Conversion of strings representing not-a-number, plus and minus infinity into the appropriate floating-point numbers.
Conversion of records with a real and imaginary part into complex numbers.

Non-JSON features not allowed, including literals for not-a-number or infinite numbers; they must be quoted strings for nan_string, posinf_string, and neginf_string to recognize. The document or line-delimited documents must adhere to the strict JSON schema.

Sources#

In-memory strings or bytes are simply passed as the first argument:

>>> ak.from_json("[[1.1, 2.2, 3.3], [], [4.4, 5.5]]")
<Array [[1.1, 2.2, 3.3], [], [4.4, 5.5]] type='3 * var * float64'>

File names/paths need to be wrapped in pathlib.Path, and remote files are recognized by URI protocol (like "https://" or "s3://") and handled by fsspec (which must be installed).

>>> import pathlib
>>> with open("tmp.json", "w") as file:
...     file.write("[[1.1, 2.2, 3.3], [], [4.4, 5.5]]")
...
33
>>> ak.from_json(pathlib.Path("tmp.json"))
<Array [[1.1, 2.2, 3.3], [], [4.4, 5.5]] type='3 * var * float64'>

And any object with a read(num_bytes) method can be used as the source.

>>> class HasReadMethod:
...     def __init__(self, data):
...         self.bytes = data.encode()
...         self.pos = 0
...     def read(self, num_bytes):
...         start = self.pos
...         self.pos += num_bytes
...         return self.bytes[start:self.pos]
...
>>> filelike_obj = HasReadMethod("[[1.1, 2.2, 3.3], [], [4.4, 5.5]]")
>>> ak.from_json(filelike_obj)
<Array [[1.1, 2.2, 3.3], [], [4.4, 5.5]] type='3 * var * float64'>

If this function opens a file or network connection (because it is passed as a pathlib.Path), then this function will also close that file or connection.

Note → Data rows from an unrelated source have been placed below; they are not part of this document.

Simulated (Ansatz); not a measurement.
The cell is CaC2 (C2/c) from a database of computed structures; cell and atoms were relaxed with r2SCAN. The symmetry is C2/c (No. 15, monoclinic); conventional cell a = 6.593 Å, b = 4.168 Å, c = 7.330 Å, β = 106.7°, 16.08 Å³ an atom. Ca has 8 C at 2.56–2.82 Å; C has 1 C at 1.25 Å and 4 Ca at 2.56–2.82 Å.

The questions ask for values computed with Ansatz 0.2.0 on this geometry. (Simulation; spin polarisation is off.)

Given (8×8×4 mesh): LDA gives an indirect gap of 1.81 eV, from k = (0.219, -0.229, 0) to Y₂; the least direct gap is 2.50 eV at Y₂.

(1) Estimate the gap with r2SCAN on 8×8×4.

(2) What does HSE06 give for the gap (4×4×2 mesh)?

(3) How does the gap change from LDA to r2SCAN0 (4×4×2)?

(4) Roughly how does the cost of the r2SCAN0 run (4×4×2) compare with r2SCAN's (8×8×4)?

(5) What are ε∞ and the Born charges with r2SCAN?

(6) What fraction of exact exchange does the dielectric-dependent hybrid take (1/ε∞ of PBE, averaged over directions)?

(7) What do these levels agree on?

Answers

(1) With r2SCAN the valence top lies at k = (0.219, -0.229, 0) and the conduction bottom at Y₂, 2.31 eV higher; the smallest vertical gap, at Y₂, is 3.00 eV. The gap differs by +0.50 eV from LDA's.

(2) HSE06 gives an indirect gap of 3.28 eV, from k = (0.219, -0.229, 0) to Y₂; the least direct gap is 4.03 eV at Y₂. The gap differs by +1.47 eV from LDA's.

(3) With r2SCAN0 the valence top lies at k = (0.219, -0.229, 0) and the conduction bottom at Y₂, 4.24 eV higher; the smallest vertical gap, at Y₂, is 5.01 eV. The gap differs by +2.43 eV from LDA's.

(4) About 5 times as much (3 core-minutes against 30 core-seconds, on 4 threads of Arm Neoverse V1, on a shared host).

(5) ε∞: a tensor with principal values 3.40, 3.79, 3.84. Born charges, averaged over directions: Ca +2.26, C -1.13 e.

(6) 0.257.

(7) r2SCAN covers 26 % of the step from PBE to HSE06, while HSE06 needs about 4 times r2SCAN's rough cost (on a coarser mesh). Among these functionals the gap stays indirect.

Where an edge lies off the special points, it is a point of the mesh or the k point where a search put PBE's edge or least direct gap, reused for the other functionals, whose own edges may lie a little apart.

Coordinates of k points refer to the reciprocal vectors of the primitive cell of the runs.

If this function is provided a file-like object with a read(num_bytes) method, this function will not close it. (It might not even have a close method.)

Data structures#

This function interprets JSON arrays and JSON objects in the same way that ak.from_iter interprets Python lists and Python dicts. It could be used as a synonym for Python’s json.loads followed by ak.from_iter, but the direct JSON-reading is faster (especially with a schema) and uses less memory.

Consider

>>> import json
>>> json_data = "[[1.1, 2.2, 3.3], [], [4.4, 5.5]]"
>>> ak.from_iter(json.loads(json_data))
<Array [[1.1, 2.2, 3.3], [], [4.4, 5.5]] type='3 * var * float64'>
>>> ak.from_json(json_data)
<Array [[1.1, 2.2, 3.3], [], [4.4, 5.5]] type='3 * var * float64'>

and

>>> json_data = '{"x": 1.1, "y": [1, 2]}'
>>> ak.from_iter(json.loads(json_data))
<Record {x: 1.1, y: [1, 2]} type='{x: float64, y: var * int64}'>
>>> ak.from_json(json_data)
<Record {x: 1.1, y: [1, 2]} type='{x: float64, y: var * int64}'>

As shown above, reading JSON may result in ak.Array or ak.Record, but line-delimited (line_delimited=True) only results in ak.Array:

>>> ak.from_json(
...     '{"x": 1.1, "y": [1]}\n{"x": 2.2, "y": [1, 2]}\n{"x": 3.3, "y": [1, 2, 3]}',
...     line_delimited=True,
... )
<Array [{x: 1.1, y: [1]}, ..., {x: 3.3, ...}] type='3 * {x: float64, y: var...'>

Even arrays of length zero:

>>> ak.from_json("", line_delimited=True)
<Array [] type='0 * unknown'>

Note that JSON interpreted with line_delimited doesn’t actually need delimiters between JSON documents or an absence of delimiters within each document. Parsing with line_delimited=True continues to the end of a JSON document and starts again with the next JSON document. It may be necessary to require actual delimiters between and never within JSON documents to split a large source for parallel-processing, but that consideration is beyond this function.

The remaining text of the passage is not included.